They have their use-cases for pseudo-filesystems or overlay filesystems
such as overlayfs. So I always appreciated Seth's idea and work to
enable this (see [1]).

However, they have too many limitations for a lot of use-cases. From a
pure security perspective as they are not easily useable for fileystems
that parse user provided images. But also because they apply filesystem
wide which renders a whole range of use-cases completely infeasible.

> for the case where unprivileged mounting of filesystem is allowd.
> (FS_USERNS_MOUNT). And once filesystem allows that, that means if
> uid in user_ns will show up on disk. So root inside user namespace
> creates a file foo.txt, it should show up on disk as uid/gid 0/0.

Yes.
Below, I'll be using the 'u' prefix to indicate a raw device or
userspace id and the 'k' prefix to indicate a kernel id generated by
make_k*id() when the inode cache is initialized (same as I did in the
documentation you read).

Now say we have an xfs filesystem with a bunch of files that are stored
on-disk with the following ownership:

dir id:       u0
dir/file1 id: u1000
dir/file2 id: u2000

If we mount this xfs filesystem in the init_user_ns and these files are
read into the inode cache the i_*id_write() helper is called. The
helpers is then passed the on-disk id. It will call make_k*id()
internally and map the on-disk id into a k*id according to the idmapping
of the userns the filesystem is mounted in.

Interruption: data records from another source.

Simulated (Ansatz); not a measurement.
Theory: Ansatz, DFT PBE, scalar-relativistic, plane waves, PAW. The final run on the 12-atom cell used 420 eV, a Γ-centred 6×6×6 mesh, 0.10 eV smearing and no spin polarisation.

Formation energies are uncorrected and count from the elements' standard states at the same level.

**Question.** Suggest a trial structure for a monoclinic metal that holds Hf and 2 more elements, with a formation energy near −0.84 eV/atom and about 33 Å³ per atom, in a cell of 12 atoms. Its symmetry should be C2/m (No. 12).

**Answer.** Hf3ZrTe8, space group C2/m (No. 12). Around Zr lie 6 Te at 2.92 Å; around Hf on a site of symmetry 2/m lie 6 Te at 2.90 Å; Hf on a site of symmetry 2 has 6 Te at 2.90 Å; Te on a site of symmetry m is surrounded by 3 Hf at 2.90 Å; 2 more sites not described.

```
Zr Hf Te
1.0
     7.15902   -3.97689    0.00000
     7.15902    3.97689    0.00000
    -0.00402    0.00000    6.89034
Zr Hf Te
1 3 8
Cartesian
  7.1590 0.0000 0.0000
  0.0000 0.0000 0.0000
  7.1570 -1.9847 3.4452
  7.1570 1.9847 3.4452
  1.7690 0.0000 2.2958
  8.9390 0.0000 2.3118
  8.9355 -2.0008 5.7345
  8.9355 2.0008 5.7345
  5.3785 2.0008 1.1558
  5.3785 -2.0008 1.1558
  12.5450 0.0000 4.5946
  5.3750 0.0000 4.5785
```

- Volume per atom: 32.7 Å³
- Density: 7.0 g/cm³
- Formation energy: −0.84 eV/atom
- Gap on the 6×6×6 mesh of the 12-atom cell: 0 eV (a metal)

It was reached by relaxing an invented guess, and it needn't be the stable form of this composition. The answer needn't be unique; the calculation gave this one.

If the xfs filesystem is mounted in the init_user_ns the the on-disk
_value_ is identical to the _value_ stored in i_{g,u}id:

dir i_*id:       k0
dir/file1 i_*id: k1000
dir/file2 i_*id: k2000

If we _pretend_ for a minute it were possible to mount an xfs filesystem
in a userns with an idmapping of 0:10000:10000 then the value stored
on-disk would be different from the value stored in i_*id. The values in
i_*gid of struct inode would be:

dir i_*id:       k10000
dir/file1 i_*id: k11000
dir/file2 i_*id: k12000

So the i_*id values would be mapped into the userns. Consequently the fs
becomes useable for callers within that userns.

So when userns root creates a new file i_*id_read() will be passed
k10000. When the inode is written to disk the mapping needs to be
undone. So i_*id_read() is called which will map k10000 back to the
on-disk value u0 which is then stored on-disk.

> 
> Overlayfs does allow "FS_USERNS_MOUNT". I don't think it ever translates
> them back to user space id using filesystem idmappings. It just passes kuid

Yes, because overlayfs itself doesn't write anything to disk. The fs
used for the upperdir is doing that.

> down to underlying filesystem. And if underlying filesystem
> does not support "FS_USERNS_MOUNT", then files created by
> root inside userns, show up as owned some unpriviliged id
> on host.

Provided that upperdir is writable, yes.

> 
> I guess overlayfs is little special in this sense because it does
> not actually save files on disk and does not have to translate
> kuid back to uid using filesystem idmappings.

Yes.

Christian

[1]: https://www.forshee.me/container-mounts-in-ubuntu-1604/